This topic is so interesting, I tried to write a bit of an essay about it! :laughing: Here it is:
For me, there is no rational argument for or against the validity of any religion, though I sympathise more with the values of some than others.
Since I tend to think very rationally, I can only think in terms of what I know for sure. I know for sure that humans exist, that humans will have to co-exist for the duration of their life, that there is a definite beginning and end. I also think it is desirable to have everyone exist happily. From the fact that we exist and the urge to live together happily, which I am inclined to think is part of human nature (this is, indeed, a belief, since I cannot prove it), I sympathise with humanism: Loving my fellow human beings and letting everyone do whatever they like to do best (within certain boundaries, of course).
However, I think there are strong signs that there might be something like a religious feeling. The first one is purely numerical: Religion is extremely widespread: Even the most primitive cultures in remote areas have some kind of belief. The second one is rather subjective; I feel that it is hard not to experience a feeling of wonderment when looking at the world in detail. Certainly, science can describe nature quite well; but it cannot say why it is this way, and I find that if you look at things long enough, like a tree for instance, you start to realise that things are quite amazing.
There might be an alternative explanation: Possibly, religion is man's attempt to find explanations for everything. I have yet to hear about a religion which does not offer some explanation for life after death or for how the world was created. These are questions that cannot be answered rationally, and there are gaps in human systems of thought without answers for them. We always look for a reason for things to be the way they are, so perhaps this is why we created religion. It is very tempting to accept the ''absolute truths'' a religion provides in order to have a system of thought in which all questions are answered. I am too much of a sceptic to do that, though.

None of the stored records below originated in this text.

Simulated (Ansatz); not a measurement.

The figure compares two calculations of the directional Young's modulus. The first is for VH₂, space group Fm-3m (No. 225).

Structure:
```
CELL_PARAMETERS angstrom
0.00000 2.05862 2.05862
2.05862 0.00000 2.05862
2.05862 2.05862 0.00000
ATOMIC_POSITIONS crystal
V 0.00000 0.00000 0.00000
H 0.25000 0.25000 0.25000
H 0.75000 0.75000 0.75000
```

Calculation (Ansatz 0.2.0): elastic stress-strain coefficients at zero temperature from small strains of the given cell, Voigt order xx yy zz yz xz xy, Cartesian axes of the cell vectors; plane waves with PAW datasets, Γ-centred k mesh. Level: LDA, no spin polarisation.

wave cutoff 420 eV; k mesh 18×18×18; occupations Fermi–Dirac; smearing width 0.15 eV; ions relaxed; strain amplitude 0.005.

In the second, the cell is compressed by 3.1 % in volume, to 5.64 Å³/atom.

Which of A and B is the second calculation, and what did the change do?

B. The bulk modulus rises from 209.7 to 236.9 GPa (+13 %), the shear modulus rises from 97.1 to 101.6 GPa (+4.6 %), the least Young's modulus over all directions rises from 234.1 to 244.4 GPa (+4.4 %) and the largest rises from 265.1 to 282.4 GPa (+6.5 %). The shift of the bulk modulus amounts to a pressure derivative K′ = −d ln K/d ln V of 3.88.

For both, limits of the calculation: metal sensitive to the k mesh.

Since I tend to believe in the feeling of wonderment I described earlier, I think that the reason religions exist is this religious feeling, upon which systems of thought, providing explanations, are then built. It seems to me that the rituals involved in practically every religion cannot be explained if religion were merely a rational construct, and brain analyses have shown, I believe, that there is a centre in the brain which is active when a person is in a religious mood.
Another question I would like to discuss is whether the emotional feeling is more of a rational ''revelation'' which provides all the rational answers or just an emotional feeling that does not provide information. I think there are some facts that point towards it being the latter:
If there were one absolute rational truth revealed in the experience, why then are there so many different, conflicting religions? One could argue that most must have been lying about their experiences. But which one? And wouldn't the absolute truth, if there were such a thing, be obviously enlightening to everyone? Why then are there so many large religions, who are all sure they are right?
To me, the emotional explanation seems more logical. If you just have a feeling of wonder, perhaps you try to explain it and make a system out of it with your rational mind. Perhaps, these days, every religion tells a person who has had the experience that it is their god who provided it, which turns the person into an avid follower.
Finally, I would like to add that I think Christian values are generally very good. However, I think that the good ones can also be justified objectively; also, I do not think it is wise to hang on to a potentially wrong idea merely because it creates good people, like the Christian religion often does -- although since Christian ****-phobics and creationists show that the opposite can be true, too. I have read St Matthews Gospel, and it seems to me that Jesus's main message was: ''Follow your inner light!''. Though mentions of hell and punishment put me off, I heartily agree with his core message.
I hope I have succeeded in outlining my thought process and in being as objective as possible, and am looking forward to your answers!